John 8:34-36, Galatians 5:1, 2 Corinthians 3:17
- Define freedom in your own words.
- What comes to mind when you think of being free?
- Does following Jesus sound like freedom to you? Why or why not?
It was never an explicit rule that I wasn’t allowed to sneak out of my house late at night (at least I don’t remember the rule being explicitly stated), but I can still feel that rebellious thrill of successfully sneaking out when I was a senior in high school.
Usually, we tend to associate freedom with being free from rules or authority. Imagine the freedom of walking into school without the burden of following strict rules. What would you do with that kind of freedom? Imagine walking into your house without having to listen to your parents at all. It sounds freeing, right?
Or maybe you’re more like I was and you don’t constantly feel the burden of strict rules, but you have tasted the freedom of taking that rebellious leap.
But is that true freedom?
And yet it seems to be what we crave the most, isn’t it?
We often believe freedom can only be found when we are completely in charge of ourselves; following every whim, passion, and desire without any kind of hinderance or guilt to accompany our actions.
But why don’t we get the freedom we chase when we try to live this way?
Imagine a school with no rules where everyone is free to do as he pleases without the worry of any consequences. If you wanted to physically harm someone, pick your punching bag. If you wanted to skip class, skip away. If you wanted to yell at a teacher, bring a megaphone. If you wanted to break dress code, wear anything in your closet.
It would be complete chaos. No one would truly be safe and most people would use their freedom at the expense of others’ freedom.
This is not true freedom. It is the freedom we want because we have a sinful nature that craves the opposite of what God designed us to crave. As we see in these verses today, true freedom is only found in Christ.
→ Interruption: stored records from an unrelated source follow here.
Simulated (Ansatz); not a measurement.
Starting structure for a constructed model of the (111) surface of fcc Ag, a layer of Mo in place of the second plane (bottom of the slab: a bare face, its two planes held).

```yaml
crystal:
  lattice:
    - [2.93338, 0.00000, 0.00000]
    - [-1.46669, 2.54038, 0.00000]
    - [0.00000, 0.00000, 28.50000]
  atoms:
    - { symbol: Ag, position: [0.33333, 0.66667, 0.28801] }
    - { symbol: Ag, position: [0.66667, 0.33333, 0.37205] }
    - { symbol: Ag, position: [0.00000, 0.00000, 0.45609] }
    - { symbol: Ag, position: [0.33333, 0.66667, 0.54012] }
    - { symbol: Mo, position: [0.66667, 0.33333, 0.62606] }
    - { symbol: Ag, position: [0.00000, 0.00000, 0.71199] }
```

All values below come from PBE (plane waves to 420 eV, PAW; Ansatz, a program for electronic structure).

So why do people find Christianity so boring and restrictive? Why do so many teenagers want to break freedom from the “chains” of religion?
Usually because they’re doing just that—following a religion. They’ve grown up believing that Jesus provides a list of rules to follow; that following Jesus consists of sitting quietly in church, following private school rules, dressing modestly, being nice to others, and following a list of right and wrong.
I’d want freedom from that life, too. It’s sustainable when you’re a kid, but eventually when you hit the teen years you crave more freedom, responsibility, depth, and reality and this fake life just won’t cut it for you anymore.
Jesus gives us the freedom we were created for and what we truly and deeply desire. Because Jesus lived the perfect life that we could not, we are free from the need to be perfect on our own. Because Jesus died in our place, we are free from the guilt and shame of our mistakes. And because Jesus rose to life, we are free to enter into a relationship with him and step into who we were created to be.
Sure, Jesus teaches us how to live, but not in the way that you may think or have learned your whole life. He doesn’t set out a list of rules that we need to follow in order that we may be good enough in his eyes. In fact, when Jesus came to live here on earth, he made many of the religious rule-followers angry and confused because he wasn’t concerned with following their fabricated set of laws and religion. Jesus represented true freedom in the way he lived by being gracious, merciful, generous, kind, sacrificial, and loving to all people. But most of all he represented true freedom because he fully believed he was loved by God and then lived every second of his days walking in that assurance of love.
The true freedom we crave is to be fully known and loved—even when (especially when)—we mess up and fall short.
This is the freedom that Jesus gives us because of his love for us. And it’s this Easter season that can point us not to a lackluster story about a man on a cross, but the Son of God making himself nothing for us so that we may live free forever.
You are free!
Free to stumble, fail, and fall short. Free to step into who God made you to be. And free to be loved without the expectation of being perfect.
But it’s only when we give ourselves fully to Jesus and allow him to be Lord of our lives do we get to live in that freedom. It’s only when we can trust that Jesus meant it when he said that he brings freedom that we will find the freedom we’ve been truly craving.
- Are you experiencing this kind of freedom in following Jesus? What is holding you back? Process that in your time with God this week.
- Take time to memorize one of the verses you read today as a reminder that Jesus brings true freedom
- Start you prayers this week by reminding yourself of the Gospel—that Jesus lived a perfect life for you, died in your place, and defeated sin and death so that you could go free. Begin every prayer thanking him for this and reminding yourself of this truth that sets you free.
- Keep a list this week of every time you felt freedom. Then take time to process with God whether it was true freedom or false freedom.